The 10 Most Dramatic Holes in Arizona
In reference to golf in Arizona, Tom Weiskopf once said, "By law, we can only irrigate 90 acres of turf. Consequently, most of the new courses are target-oriented. On the plus side, this makes for a unique, dramatic look, the striking contrasts of green formality against the rugged desert backdrop."
With a nod to that aesthetic sensibility, we present the 10 most dramatic desert holes you can play, in alphabetical order.
Boulders Resort (South Course), Carefree
6th hole, 355 yards, par 4
Architect: Jay Morrish (1991)
$75-$285, 480-488-9028, bouldersclub.com
You literally tee off atop a gigantic, prehistoric boulder, straight out of "The Flintsones," to a sunken fairway framed by desert and a lake that hugs the right side. A full-blooded slice will find the hotel lobby.
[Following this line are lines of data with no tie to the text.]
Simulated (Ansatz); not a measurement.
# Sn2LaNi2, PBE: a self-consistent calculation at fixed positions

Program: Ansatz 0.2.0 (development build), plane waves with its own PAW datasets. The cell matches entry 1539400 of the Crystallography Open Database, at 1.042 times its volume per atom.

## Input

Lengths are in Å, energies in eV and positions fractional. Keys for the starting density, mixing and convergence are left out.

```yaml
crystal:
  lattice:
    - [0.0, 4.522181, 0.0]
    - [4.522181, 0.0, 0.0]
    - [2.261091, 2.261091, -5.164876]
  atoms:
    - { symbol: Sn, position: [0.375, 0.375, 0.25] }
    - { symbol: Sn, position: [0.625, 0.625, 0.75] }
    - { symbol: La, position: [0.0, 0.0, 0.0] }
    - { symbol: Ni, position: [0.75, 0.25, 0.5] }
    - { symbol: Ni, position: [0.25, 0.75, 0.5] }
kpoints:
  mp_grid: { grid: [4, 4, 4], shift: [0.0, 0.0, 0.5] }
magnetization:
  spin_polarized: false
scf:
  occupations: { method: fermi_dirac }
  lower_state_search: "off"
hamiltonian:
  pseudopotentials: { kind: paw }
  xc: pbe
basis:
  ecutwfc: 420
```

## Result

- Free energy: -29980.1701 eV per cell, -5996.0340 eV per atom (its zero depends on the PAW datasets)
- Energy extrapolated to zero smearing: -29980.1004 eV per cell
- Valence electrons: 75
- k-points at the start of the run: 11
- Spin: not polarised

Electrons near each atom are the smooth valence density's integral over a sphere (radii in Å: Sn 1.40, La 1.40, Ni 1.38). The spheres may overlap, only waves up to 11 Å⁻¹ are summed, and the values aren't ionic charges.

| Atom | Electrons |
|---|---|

The Gallery Golf Club at Dove Mountain (North Course), Marana
9th hole, 725 yards, par 5
Architects: John Fought/Tom Lehman (1999)
$75-$195, 520-744-4700, gallerygolf.com
Admittedly this king-sized hole plays downhill, but a lake to the right, a phalanx of bunkers and an undulating green fronted by an arroyo make 5s here a coveted prize.
Gold Canyon Golf Club (Dinosaur Mountain Course), Gold Canyon
4th hole, 467 yards, par 4
Architect: Ken Kavanaugh (1987)
$74-$139, 480-982-9449, gcgr.com
An elevated tee, a wide, right-to-left sloping fairway, saguaro-studded rough and overwhelming views of the Superstition Mountains define this tremendous par-4 some 45 minutes east of Phoenix.
Grayhawk Golf Club (Talon Course), Scottsdale
11th hole, 175 yards, par 3
Architects: David Graham/Gary Panks (1994)
$50-$220, 480-502-1800, grayhawkgolf.com
"Swinging Bridge" starts with a walk over a swaying rope bridge to the back tee, then calls for a healthy carry over a box canyon filled with thorny underbrush to a two-tiered, boldly bunkered green.
The Phoenician Golf Club (Desert Course), Scottsdale
6th hole, 180 yards, par 3
Architect: Jack Snyder (1981)
$29-$199, 480-423-2449, thephoenician.com
On a shortish course full of stunning scenery, this drop-shot hole is the showstopper, primarily due to its side-of-the-mountain tee box, unforgettable views of downtown Scottsdale and mountain ranges far and wide.
SunRidge Canyon Golf Club, Fountain Hills
17th hole, 209 yards, par 3
Architect: Keith Foster (1995)
Two sets of tees, located 300 yards apart and used on alternating days, approach the horseshoe-shaped green from two different angles. They are both spectacular shots from elevated tees amid rock- and cactus-covered slopes.
TPC Scottsdale (Stadium Course), Scottsdale
17th hole, 332 yards, par 4
Architects: Tom Weiskopf/Jay Morrish (1986)
$67-$249, 480-585-4334, tpc.com/Scottsdale
In-your-face vistas of the McDowell Mountains lend grandeur to this flat, drivable par-4, but the drama emerges from the design itself, where cross bunkers, native desert areas and a funky green crowded by water lead to thought-provoking shot options.
Troon North (Monument Course), Scottsdale
3rd hole, 564 yards, par 5
Architects: Tom Weiskopf/Jay Morrish (1990)
The feature that gave the course its name is a massive boulder placed squarely in the center of the landing zone, 240 yards from the green at this dogleg right. Go left, right or over it or lay up short but either way, you must deal with it.
Ventana Canyon Golf Club (Mountain Course), Tucson
3rd hole, 107 yards, par 3
Architect: Tom Fazio (1984)
$63-$225 520-577-1400, ventanacanyonclub.com
"Hole in the Wall," as it's called, is the most dramatic desert hole of all. It demands an impossibly short drop shot over a cactus- and boulder-infested canyon to a tiny, two-tier green.
We-Ko-Pa Golf Club (Cholla Course), Fort McDowell
8th hole, 605 yards, par 5
Architect: Scott Miller (2001)
$45-$210, 480-836-9000, wekopa.com
This downhill, dogleg right serves up stirring mountain backdrops and dense desert foliage, but complicating matters is a dry wash that bisects the fairway at 150 yards out and slithers on a diagonal to the left side of the green.